Why a Flat Retainer Fee         

RTD has chosen to implement a flat retainer fee model where the client’s fee is adjusted every three years rather than the more common model of being paid on a  percentage of assets where fees vary with each quarter.  We believe the following to be some of the advantages of using flat retainers:

Reduction of Conflicts of Interest 

While it is virtually impossible toavoid all conflicts of interest, we believe that fees that are not adjusted each quarter based on the assets managed reduces these conflicts.  Decisions that may reduce the assets, such as “Should I pay off my mortgage?”; “Is this a business that I should invest in?”; “Please review an investment opportunity of which I have been made aware” may create conflicts for the advisor to provide objective advice since they have the potential to reduce the firm’s income.

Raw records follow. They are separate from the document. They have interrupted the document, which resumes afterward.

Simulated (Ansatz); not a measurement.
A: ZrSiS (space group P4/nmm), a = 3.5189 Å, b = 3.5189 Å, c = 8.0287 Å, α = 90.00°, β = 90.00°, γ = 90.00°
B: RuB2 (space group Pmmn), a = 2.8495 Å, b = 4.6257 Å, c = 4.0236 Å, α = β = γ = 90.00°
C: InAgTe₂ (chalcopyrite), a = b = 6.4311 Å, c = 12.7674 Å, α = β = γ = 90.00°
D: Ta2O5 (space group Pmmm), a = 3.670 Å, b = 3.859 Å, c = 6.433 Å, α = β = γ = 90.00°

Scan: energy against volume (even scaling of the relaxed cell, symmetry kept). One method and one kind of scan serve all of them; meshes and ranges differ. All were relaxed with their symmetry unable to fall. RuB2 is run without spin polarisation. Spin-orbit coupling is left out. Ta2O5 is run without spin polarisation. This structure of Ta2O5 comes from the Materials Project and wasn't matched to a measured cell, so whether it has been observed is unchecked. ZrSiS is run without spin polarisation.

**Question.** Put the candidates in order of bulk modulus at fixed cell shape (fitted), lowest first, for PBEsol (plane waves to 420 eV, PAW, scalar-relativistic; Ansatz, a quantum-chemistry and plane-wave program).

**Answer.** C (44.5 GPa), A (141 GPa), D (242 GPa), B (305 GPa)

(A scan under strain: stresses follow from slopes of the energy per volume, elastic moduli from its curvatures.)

Emphasis on the Holistic Nature of Financial Life planning

We certainly understand that portfolio management is an integral part of any successful financial plan, but it isn’t the only element that contributes to success. The fact is that we coordinate and provide advice on many other elements of your financial life such as retirement planning, estate planning, income tax planning, risk management, cash flow planning, philanthropy, investments not actively managed by RTD such as 401(k) plans, and many other areas. While you may find our total fee similar in amount to firms that charge a percent of assets, we believe that a fee that is represented by only one element of your financial life, i.e. investments, may inevitably result in some of the other areas that are so important to your success being ignored.  Someone once said, “Follow the money”.

Advisors Should Be Paid For What They Can Control  

What if the market increases by 35% in a year, and your portfolio experiences a similar increase?  While we would all be gratified that the markets cooperated and that equaling market returns can often be difficult, why should your advisory firm get a 35% increase for something over which they had little or no control?  Of course, this also works the other way in a down market which is the time when your planning firm is arguably more valuable to you.  At RTD, we do control your allocation, and the advice we provide in all areas of your financial life, and those services do not change simply because the markets are experiencing gains or losses. Nor should the fees you pay.

Advisory Firms Should Not Be Encouraged to Place Their Clients in Risky Portfolios 

At RTD, we believe that clients should only be exposed to enough market fluctuations and volatility that are necessary to reach their goals.  And since we are not being compensated as a percent of assets, we have little incentive to increase our clients’ levels of risk.   We build portfolios and allocations with only one thing in mind – helping our clients reach their long-term goals by advising them on all aspects of their financial lives.